KUALA LUMPUR: The government has been making significant progress in addressing uncertainties about Malaysia’s medium-term outlook after the 2018 general election, says Fitch Ratings.

The government had faced a difficult task since taking office to reassure investors of policy continuity amid persistent concerns about political stability, fiscal consolidation and the outlook for economic growth, it added.

“The Pakatan Harapan coalition has made significant strides in improving Malaysia's governance standards since taking office, which has helped to bolster the country's credit rating.

“It has notably improved fiscal transparency and moved to tackle corruption scandals such as 1Malaysia Development BhdD. This has been reflected in a jump in its World Bank governance indicators, the biggest improvement among Fitch-rated sovereigns over the last year,” Fitch said in a statement late last week.

The rating agency said there was potential for further improvement as Malaysia's governance indicators remained below those of its “A-“ rated peers.

In a video interview with Fitch released last week, Minister of Finance Lim Guan Eng emphasised the government's commitment to fiscal consolidation over the medium term in light of Malaysia's relatively high public debt at 65 per cent of gross domestic product (GDP).

Fitch said in its 2020 Budget announced last October, the government had set a deficit target of 3.2 per cent, which Lim stressed balanced the need to support growth against the need to narrow the deficit over time.

“The perception of the PH administration among foreign investors is particularly significant for Malaysia as foreign-investor holdings of domestic government bonds amount to around 20 per cent of the total, albeit down from a high of 33 per cent in 2016 and less than Indonesia's 39 per cent.

“Foreign direct investment could also serve to support faster economic growth. Malaysia has potential to benefit from the ongoing relocation of export-oriented manufacturing from China,” Fitch noted.

Meanwhile, Malaysia's foreign currency issuer rating has been upgraded to A+ from A previously with stable outlook by Rating and Investment Information Inc (R&I).

The firm also affirmed Malaysia's domestic currency issuer rating at A+ with stable outlook, and its foreign currency short-term debts of a-1.

R&I said the country's fiscal balance was on an improving trend, while the government debt ratio had stabilised.

The government's institutional reform would help enhance fiscal transparency and maintain discipline, the agency said in a statement last Friday.

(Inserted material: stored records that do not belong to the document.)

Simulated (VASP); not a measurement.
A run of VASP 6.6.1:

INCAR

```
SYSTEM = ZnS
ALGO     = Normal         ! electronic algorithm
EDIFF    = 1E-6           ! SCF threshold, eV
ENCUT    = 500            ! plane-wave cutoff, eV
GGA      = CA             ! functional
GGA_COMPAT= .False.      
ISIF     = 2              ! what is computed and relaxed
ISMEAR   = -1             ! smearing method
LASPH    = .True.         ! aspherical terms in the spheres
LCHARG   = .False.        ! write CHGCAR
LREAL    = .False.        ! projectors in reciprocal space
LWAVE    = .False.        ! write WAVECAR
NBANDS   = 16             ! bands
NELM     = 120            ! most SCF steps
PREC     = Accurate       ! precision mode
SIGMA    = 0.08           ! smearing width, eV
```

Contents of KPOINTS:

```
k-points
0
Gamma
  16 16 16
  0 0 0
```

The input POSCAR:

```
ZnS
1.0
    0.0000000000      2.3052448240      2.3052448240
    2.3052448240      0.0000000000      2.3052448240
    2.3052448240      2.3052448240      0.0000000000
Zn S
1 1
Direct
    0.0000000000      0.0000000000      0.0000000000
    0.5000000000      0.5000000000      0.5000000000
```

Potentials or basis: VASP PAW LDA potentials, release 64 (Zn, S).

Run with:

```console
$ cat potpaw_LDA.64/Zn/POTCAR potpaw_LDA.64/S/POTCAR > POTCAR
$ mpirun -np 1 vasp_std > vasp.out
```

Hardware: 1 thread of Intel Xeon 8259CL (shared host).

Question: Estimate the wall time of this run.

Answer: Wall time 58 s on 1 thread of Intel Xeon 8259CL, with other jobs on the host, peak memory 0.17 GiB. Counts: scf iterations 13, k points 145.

R&I said Malaysia's economy had been supported by buoyant private consumption last year, although exports and investment decreased due primarily to lower oil prices and a slowdown in the semiconductor market.

“Real GDP is projected to grow around 4.5 per cent in 2019. In anticipation of recovery in exports and private investment, the government estimates real GDP growth for 2020 at 4.8 per cent, which is slightly higher than the consensus forecast."

R&I expects the country's real GDP growth to keep hovering in the mid 4.0 per cent range, benefiting from solid domestic demand.

However, it said attention should be paid to developments in the economies and trade relations of the US and China, two major export destinations for Malaysia.

“There is some indications that companies have sought to relocate their production to Malaysia due to the US-China trade friction. Indeed, amounts of approved investments from the US increased significantly in 2019, primarily for semiconductor-related industries.”